For those of us who have known for years that man-made carbon dioxide emissions have nothing to do with global warming, and who recognise that an unnecessary international carbon trading scheme would be wide open to abuse, this comes as no surprise.

He then presented a few points “courtesy of Australia’s Carbon Sense Coalition”, beginning with:

There is no global warming crisis. The world is just emerging from the Little Ice Age, so naturally temperatures will be above those of last century.

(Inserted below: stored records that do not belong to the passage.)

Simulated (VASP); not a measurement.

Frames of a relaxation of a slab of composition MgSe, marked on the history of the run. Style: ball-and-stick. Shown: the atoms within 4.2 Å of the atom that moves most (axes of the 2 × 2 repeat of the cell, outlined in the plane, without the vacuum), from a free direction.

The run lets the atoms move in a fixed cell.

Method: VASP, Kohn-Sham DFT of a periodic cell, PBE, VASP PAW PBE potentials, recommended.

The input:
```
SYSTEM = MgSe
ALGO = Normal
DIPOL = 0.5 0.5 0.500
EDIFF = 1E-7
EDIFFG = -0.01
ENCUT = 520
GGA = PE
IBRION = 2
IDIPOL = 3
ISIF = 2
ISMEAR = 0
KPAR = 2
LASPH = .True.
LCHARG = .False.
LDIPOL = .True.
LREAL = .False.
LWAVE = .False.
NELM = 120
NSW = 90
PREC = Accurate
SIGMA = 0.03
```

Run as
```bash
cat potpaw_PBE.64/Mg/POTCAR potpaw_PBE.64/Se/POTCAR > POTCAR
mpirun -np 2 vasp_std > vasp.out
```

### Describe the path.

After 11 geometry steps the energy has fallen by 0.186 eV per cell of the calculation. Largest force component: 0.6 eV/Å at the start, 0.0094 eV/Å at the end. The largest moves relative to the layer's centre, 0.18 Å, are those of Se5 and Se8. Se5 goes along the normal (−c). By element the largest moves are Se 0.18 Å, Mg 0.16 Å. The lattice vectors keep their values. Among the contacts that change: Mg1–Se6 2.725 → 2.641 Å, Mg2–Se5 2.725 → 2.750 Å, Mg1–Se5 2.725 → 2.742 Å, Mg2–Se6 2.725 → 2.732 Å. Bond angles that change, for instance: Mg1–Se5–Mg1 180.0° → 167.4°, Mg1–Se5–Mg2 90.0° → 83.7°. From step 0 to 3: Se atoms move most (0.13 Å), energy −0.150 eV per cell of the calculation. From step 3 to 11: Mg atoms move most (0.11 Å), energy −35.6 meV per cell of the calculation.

There follow 317 words (yes, I counted them) lifted directly from this document (pdf), published in January by Viv Forbes of the aforementioned Carbon “Sense” Coalition. No quotation marks. No indication that this is a direct lift. But of the 800 words in Garth’s column, 37.5% were written by Viv Forbes. I wonder if Garth is forwarding a share of his cheque? The same column, in a slightly different form was reprinted in Rotorua the next day.

A sorry tale of lazy journalism maybe, but also the start of a little saga…

Jim Salinger, NZ’s best known climate scientist (last seen (that’s him on the left at the beginning) enjoying a sausage sizzle with Rhys Darby and Keisha Castle-Hughes), happened to read Garth’s column and was moved to pen a letter to the editor. It was published on October 12th, and said, in part:

The science of global warming is basic physics, well known since the late 19th century: Irish earth scientist John Tyndall in the 1860s found that greenhouse gases (CO2 and water vapour) block the earth’s heat escaping to space. In the 1900s, Swedish chemist Svante Arrhenius calculated that doubling CO2 would raise global temperatures 5°C. The Intergovernmental Panel on Climate Change’s best estimate is now 3°C. And only last week top climate scientists at the UK MetOffice warned that unchecked global warming could bring a severe temperature rise of 4°C by 2060. [...] I urge George to stop emitting a load of hot air and get serious about the future of our civilisation on this planet.

Jim’s blunt statement of fact piqued Garth in his sulphurous lair, and this morning there appeared a robust response from our grizzled veteran newspaperman:

After 13 years of writing this weekly column I have become inured to criticism, to which I rarely respond, but the letter by Jim Salinger published on the page opposite on Monday demands a reply.

Typical of patronising PhDs, Dr Salinger labels me a “climate change denier”. That is downright dishonest. However, it is understandable considering that those who peddle the CO2-is-the-cause-of-global-warming fallacy rely on pseudo-science which is in itself dishonest.

Sock it to him Garth! This time you’ll have done your research and will be ready with well thought out answers to Jim’s basic physics, won’t you?

Well, er, no. Garth’s been thumbing through the works of great communicator Bob Carter, and proceeds to quote him extensively in the remainder of the column. You guessed it. 335 words (mostly pompous bollocks), this time (mostly) properly in quotes, but still amounting to 41% of his article. Is this intellectual dishonesty or lazy journalism? In either case, why is he being paid for this nonsense?

And as for that doyen of patronising PhD’s, he’s considering a response… But he’ll write it all himself.